Corporate Governance

We look for ongoing improvement of our corporate governance system, implementing best practices and intensifying relationships among shareholders, board of directors and controlling bodies. In this process, principles are translated into objective recommendations, aligning interests and the goal of optimizing the value of the organization, thus contributing to its longevity.

General Assembly: Made up of shareholders of the companies of our Group, it decides on their structural and directive subjects, being the highest instance of the organization.

Board of Directors: Collegiate and autonomous within its prerogatives and responsibilities, according to Law and Articles of Incorporation, its responsibility is to deliberate on Petrocoque’s matters, but also to recommend deliberations to the General Assembly for every company of the Group, and may present and formalize its manifestations and opinions on our activities, according to the organization’s Corporate Governance Guidelines.

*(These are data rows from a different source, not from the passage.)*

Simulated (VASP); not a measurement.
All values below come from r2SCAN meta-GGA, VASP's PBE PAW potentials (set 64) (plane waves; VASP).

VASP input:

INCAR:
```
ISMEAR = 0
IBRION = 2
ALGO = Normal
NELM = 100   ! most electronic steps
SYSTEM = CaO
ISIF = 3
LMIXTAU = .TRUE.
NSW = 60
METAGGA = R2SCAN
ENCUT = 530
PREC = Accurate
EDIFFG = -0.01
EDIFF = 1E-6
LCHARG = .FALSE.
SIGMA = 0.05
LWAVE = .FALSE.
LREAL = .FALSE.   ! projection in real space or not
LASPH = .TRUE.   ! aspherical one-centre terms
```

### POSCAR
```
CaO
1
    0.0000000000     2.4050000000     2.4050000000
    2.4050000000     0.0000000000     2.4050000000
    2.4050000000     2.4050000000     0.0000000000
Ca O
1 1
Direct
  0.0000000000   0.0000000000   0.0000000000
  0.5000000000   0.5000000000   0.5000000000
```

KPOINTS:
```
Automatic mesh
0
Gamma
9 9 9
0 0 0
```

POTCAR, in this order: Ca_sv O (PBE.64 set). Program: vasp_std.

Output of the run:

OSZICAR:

Compensation Committee: Made up by two full  the members of the Board of Director, is accountable for deliberations  on all issues  regarding Executive Directors’ compensation.

Fiscal Council: Permanently constituted for each of our companies, this body is fully  independent from the Board of Directors and  External Auditors.

Executive Board: Elected by the Board of Directors, is made up of the following directors: Chief Executive Officer, Commercial Director, Industrial Director and Financial Director. Its task is to corporate manage our businesses, according to the mission, objectives, strategies and guidelines approved by the Board of Directors.